Wheat beers are big for summer, the experts all agreed. Hefeweizens ~ enhanced with lemon or orange wedges to bring out the flavor ~ work as light, easy warm weather refreshers.

Favorites on tap for the summer? Sam Adams Summer Ale (a perennial winner), Wachusett Blueberry Ale, Magic Hat’s Hocus Pocus and Sierra Nevada’s Summerfest and Pale Ale.

Not to be outdone, the Anheuser-Busch company has come up with a Beach Bum Blond Ale craft-type brew, said David Fields, president of Consolidated Beverages, Inc. in Auburn. He describes it as a “pale and caramel-roasted barley malt, dry-hopped.”

The demand is so great for certain craft beers that Julio’s Liquors in Westoborough has a hard time keeping them in stock, according to Joe Santos, the store’s beer manager. One beer flying off the shelves is Dogfish Head, a light, hoppy microbrew out of Delaware, he said.
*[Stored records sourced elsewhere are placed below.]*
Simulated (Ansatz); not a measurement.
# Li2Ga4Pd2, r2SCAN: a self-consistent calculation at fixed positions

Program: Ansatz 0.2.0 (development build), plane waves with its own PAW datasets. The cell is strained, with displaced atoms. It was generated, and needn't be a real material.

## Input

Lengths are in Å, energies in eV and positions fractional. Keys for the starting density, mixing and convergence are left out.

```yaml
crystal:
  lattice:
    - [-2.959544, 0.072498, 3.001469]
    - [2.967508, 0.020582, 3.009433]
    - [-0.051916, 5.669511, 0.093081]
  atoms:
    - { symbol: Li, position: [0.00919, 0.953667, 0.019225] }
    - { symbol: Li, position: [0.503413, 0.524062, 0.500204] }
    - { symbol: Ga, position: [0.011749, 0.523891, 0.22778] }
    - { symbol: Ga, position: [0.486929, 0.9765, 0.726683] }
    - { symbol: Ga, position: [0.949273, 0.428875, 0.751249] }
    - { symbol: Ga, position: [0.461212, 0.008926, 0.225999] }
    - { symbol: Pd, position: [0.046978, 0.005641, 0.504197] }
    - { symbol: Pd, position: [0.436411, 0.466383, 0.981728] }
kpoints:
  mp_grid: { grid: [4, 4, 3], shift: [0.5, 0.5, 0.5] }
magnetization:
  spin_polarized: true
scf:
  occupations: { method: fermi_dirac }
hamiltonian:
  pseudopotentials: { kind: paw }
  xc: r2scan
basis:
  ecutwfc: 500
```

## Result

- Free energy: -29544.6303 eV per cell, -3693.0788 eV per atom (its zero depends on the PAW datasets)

As beer drinkers’ palates start to develop, the microbrew department at Julio’s increases each year, Santos explained.

“The consumer is traveling more, and is more open to trying new things,” Santos said. “Even older beer drinkers are realizing there’s more out there.”

And beer in general is enjoying a higher, more upscale profile these days, said Fields, who notes that beer has a more sophisticated taste makeup and pairs very well with food ~ sometimes better than wine. “This is driving a real movement in the food industry,” he said.

WINE

If you guessed that wine drinkers can’t get enough of pinot grigio during the summer, you’re right. The light and fruity Italian white is a hot-weather staple at Worcester’s restaurants, particularly those with outdoor seating. Popular whites Sauvignon Blanc and Chardonnay also enjoy their time in the sun.

And don’t retire the reds until the leaves drop off the trees. Certain reds are surging in popularity right now reports Ryan Maloney, owner and president of Julio’s Liquors, referencing Petit Syrahs out of California, pinot noirs and merlots from Chile, and Malbecs by way of Argentina.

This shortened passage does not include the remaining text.